Daniel Shahaf <d.s <at> daniel.shahaf.name> writes:
>
> LiuYan 刘研 wrote on Thu, Nov 18, 2010 at 02:53:37 +0000:
> > Daniel Shahaf <d.s <at> daniel.shahaf.name> writes:
> >
> > >
> > > Stefan Sperling wrote on Wed, Nov 17, 2010 at 18:13:44 +0100:
> > > > On Wed, Nov 17, 2010 at 03:06:19PM +0000, LiuYan 刘研 wrote:
> > > > > I mean, if the revprops files are not in UTF-8 encoding, don't return
> > REPORT
> > >
> > > Small correction: it's meaningless to talk about the encoding of the
> > > revprop files; it's only meaningful to talk about the encoding of the
> > > value of a given property.
> > >
> > > (At the revprop files level, the values are binary, and the rest of the
> > > data in those files is always ASCII.)
> > >
> > >
> >
> > You're right Daniel, but in such situation, these revprop files can be
treated
> > as readable text files:
>
> This is simply not true: if you apply 'iconv -f latin1 -t utf-8' to
> a revprop file, you will CORRUPT that revprop file.
>
>
You're right Daniel, simply apply an 'iconv' operation to a revprop file will
CORRUPT it, there's data length value should be changed too.
So I wrote a small script to do the conversion as I mentioned at
http://article.gmane.org/gmane.comp.version-control.subversion.user/101383
The script do the following operations:
1. find out the affected revprop files
2. change the svn:log value length from "V 85" to "V 98"
3. change/convert the svn:log value to a UTF-8 encoded string
Here's the small script, and be aware of this script file is in GBK encoding.
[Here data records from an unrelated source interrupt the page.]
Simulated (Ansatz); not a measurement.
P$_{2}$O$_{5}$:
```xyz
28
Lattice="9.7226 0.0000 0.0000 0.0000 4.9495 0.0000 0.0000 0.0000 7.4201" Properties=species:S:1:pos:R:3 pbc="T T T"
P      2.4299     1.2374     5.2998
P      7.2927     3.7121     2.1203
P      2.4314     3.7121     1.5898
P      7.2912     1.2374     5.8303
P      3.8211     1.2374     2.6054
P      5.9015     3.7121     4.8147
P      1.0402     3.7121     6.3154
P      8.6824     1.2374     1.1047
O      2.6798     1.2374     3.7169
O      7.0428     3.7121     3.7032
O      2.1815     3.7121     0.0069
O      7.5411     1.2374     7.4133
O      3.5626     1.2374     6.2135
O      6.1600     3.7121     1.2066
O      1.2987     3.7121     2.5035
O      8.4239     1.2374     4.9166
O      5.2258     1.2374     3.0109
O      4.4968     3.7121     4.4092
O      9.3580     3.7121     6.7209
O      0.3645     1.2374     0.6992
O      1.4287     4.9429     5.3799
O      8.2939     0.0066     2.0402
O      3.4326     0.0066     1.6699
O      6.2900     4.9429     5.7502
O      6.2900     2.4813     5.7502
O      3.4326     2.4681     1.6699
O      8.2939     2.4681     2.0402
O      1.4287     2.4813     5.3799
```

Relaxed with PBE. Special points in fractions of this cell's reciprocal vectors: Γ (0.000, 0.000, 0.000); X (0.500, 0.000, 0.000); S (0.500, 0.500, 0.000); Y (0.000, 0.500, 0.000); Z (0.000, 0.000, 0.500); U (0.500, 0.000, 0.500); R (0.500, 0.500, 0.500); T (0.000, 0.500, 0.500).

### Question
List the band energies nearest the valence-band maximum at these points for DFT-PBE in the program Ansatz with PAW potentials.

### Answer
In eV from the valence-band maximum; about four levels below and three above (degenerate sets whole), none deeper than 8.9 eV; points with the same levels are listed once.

Administrator_at_CMTEL-SVR-HR-DB /cygdrive/d/SVNRepositories/repos/cmcc/db
$ cat fix-cvs2svn.sh
IFS=$'\n'
grep -i -r -n "Standard project directories initialized by cvs2svn" revprops/*
| cut -d ":" -f 1 > affected_files.txt
#grep result sample
#0/1:8:Standard project directories initialized by cvs2svn.由 cvs2svn
#0/133:8:Standard project directories initialized by cvs2svn.由 cvs2svn
for file in `cat affected_files.txt`
do
echo $file
#${file:9}: strip out 'revprops/'
dest_file="fix/${file:9}"
cp --force --preserve --verbose $file "fix-backup/${file:9}"
gawk 'FNR==7 {print "V 98"} FNR==8{print "Standard project directories
initialized by cvs2svn."} FNR==9{print "由 cvs2svn 初始化的标准项目文件夹"} FNR<7
|| FNR==10 {print $0}' $file | iconv --from GBK --to UTF-8 > "$dest_file"
done
Received on 2010-11-18 06:09:02 CET